Understanding C Compilation Steps
When we run a simple command like gcc program.c
, the multi-stage process turning our source code into an executable is hidden from the user. Understanding what happens behind the scenes not only demystifies compilation but also helps debug complex issues and optimize code.
In this article, we’ll break down the compilation of a C program into its fundamental steps and show how to manually execute each one using GCC flags.
The Four Stages of Compilation#
The compilation of C source code into an executable binary involves four distinct phases:
- Preprocessing (to final source code)
- Compilation (to human-readable assembly language)
- Assembly (to machine-readable object code)
- Linking (to executable binary)
Notice how “compilation”, depending on context, can refer to the entire process or just the second step of turning code into assembly. The terminology of steps 2 and 3 can be confusing, but this is not an error on the author’s side: The compilation step indeed turns source code into assembly (language), while the following assembly process (performed by the assembler) takes this assembly (language) and creates object code from it. We’ll go through it step by step using a simple example.
1. Preprocessing#
All the preprocessor does is word processing on human-readable text, replacing characters, deleting some, adding others. It is controlled by directives beginning with #
, such as #include
, #define
, and #ifdef
and performs the following tasks:
- Includes header files
- Expands macros
- Handles conditional compilation
- Removes comments
Manually Running the Preprocessor#
To get the output of the preprocessing stage, use the -E
flag:
gcc -E program.c -o program.i
This command processes all directives and produces a .i
file containing the preprocessed source code. Let’s look at a simple example:
#include <stdio.h>
#define MAX 100
int main() {
/* Comments are removed by preprocessor */
printf("Max value is: %d\n", MAX);
return 0;
}
After preprocessing, the file will contain:
- All the code from
stdio.h
- The literal value
100
replacingMAX
- The original code with comments removed
Omitting the hundreds of lines copied in from stdio.h
, the end of the resulting program.i
looks like this
int main() {
printf("Max value is: %d\n", 100);
return 0;
}
On my machine the file contains 821 lines, up from 8 of the original source code. If we include stdlib.h
as well, it’s 1924 lines of code!
2. Compilation (to human-readable assembly language)#
During this stage, the preprocessed code is translated into assembly language specific to the target processor architecture. The compiler performs:
- Syntax checking
- Type checking
- Optimization (if enabled)
- Generation of assembly code
Manually Running the Compiler#
To stop after compilation and output assembly code:
gcc -S program.i -o program.s
The resulting .s
file contains human-readable assembly instructions. Here’s a snippet from our simple example compiled for the x86-64 platform:
.LC0:
.string "Max value is: %d\n"
.text
.globl main
.type main, @function
main:
.LFB6:
.cfi_startproc
endbr64
pushq %rbp
.cfi_def_cfa_offset 16
.cfi_offset 6, -16
movq %rsp, %rbp
.cfi_def_cfa_register 6
movl $100, %esi
leaq .LC0(%rip), %rax
movq %rax, %rdi
movl $0, %eax
call printf@PLT
movl $0, %eax
popq %rbp
.cfi_def_cfa 7, 8
ret
.cfi_endproc
Notice how MAX
was replaced with the literal value 100 in the line
movl $100, %esi
and the assembly instructions for calling printf were generated.

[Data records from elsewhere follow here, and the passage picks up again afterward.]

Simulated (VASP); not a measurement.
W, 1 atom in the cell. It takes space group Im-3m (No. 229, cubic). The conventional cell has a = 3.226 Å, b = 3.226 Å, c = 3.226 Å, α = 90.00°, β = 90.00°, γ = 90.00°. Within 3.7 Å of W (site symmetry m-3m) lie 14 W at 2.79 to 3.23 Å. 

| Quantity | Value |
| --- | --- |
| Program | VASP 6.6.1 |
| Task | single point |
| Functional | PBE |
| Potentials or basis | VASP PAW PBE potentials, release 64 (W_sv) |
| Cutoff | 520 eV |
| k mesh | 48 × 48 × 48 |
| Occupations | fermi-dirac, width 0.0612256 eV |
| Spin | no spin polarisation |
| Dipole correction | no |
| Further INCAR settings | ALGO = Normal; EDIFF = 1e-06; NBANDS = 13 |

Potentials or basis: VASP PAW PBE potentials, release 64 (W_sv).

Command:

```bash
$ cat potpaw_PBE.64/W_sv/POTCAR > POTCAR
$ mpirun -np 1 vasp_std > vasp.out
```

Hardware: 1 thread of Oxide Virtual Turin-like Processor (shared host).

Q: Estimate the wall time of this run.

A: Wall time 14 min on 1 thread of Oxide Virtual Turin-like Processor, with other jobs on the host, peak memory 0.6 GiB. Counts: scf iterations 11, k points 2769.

3. Assembly (to machine-readable object code)#
The assembler converts assembly code into object code in the shape of .o
object files.
Manually Running the Assembler#
To generate object code from assembly:
gcc -c program.s -o program.o
The -c
flag tells GCC to assemble, but stop before linking. The resulting .o
file is in binary format and no longer human-readable. It holds object code that reflects the assembled instructions and data from the source code, but isn’t yet a complete, runnable program.
4. Linking#
The final stage combines one or more object files with library code to produce an executable. The linker:
- Resolves external symbol references
- Combines multiple object files
- Incorporates library code
- Sets up program entry points
Manually Running the Linker#
To link object files into an executable:
gcc program.o -o program
If your program uses external libraries, you’ll need to specify them here
gcc program.o -o program -lm # Links with the math library
with the exception of some common libraries that GCC links by default, most prominently libc (the C standard library).
Putting It All Together#
gcc -E program.c -o program.i # Preprocessor
gcc -S program.i -o program.s # Compiler
gcc -c program.s -o program.o # Assembler
gcc program.o -o program # Linker
GCC detects whether previous steps have already been performed and if not, automatically does so. For example, we can directly generate assembly from the source code like this
gcc -S program.c -o program.s
without explicitly running the preprocessing step.
Conclusion#
While modern IDEs and build systems often hide the compilation steps, understanding this process is crucial for becoming a well-rounded C programmer. Next time you encounter a cryptic compiler or linker error, hopefully these insights help you find the root cause.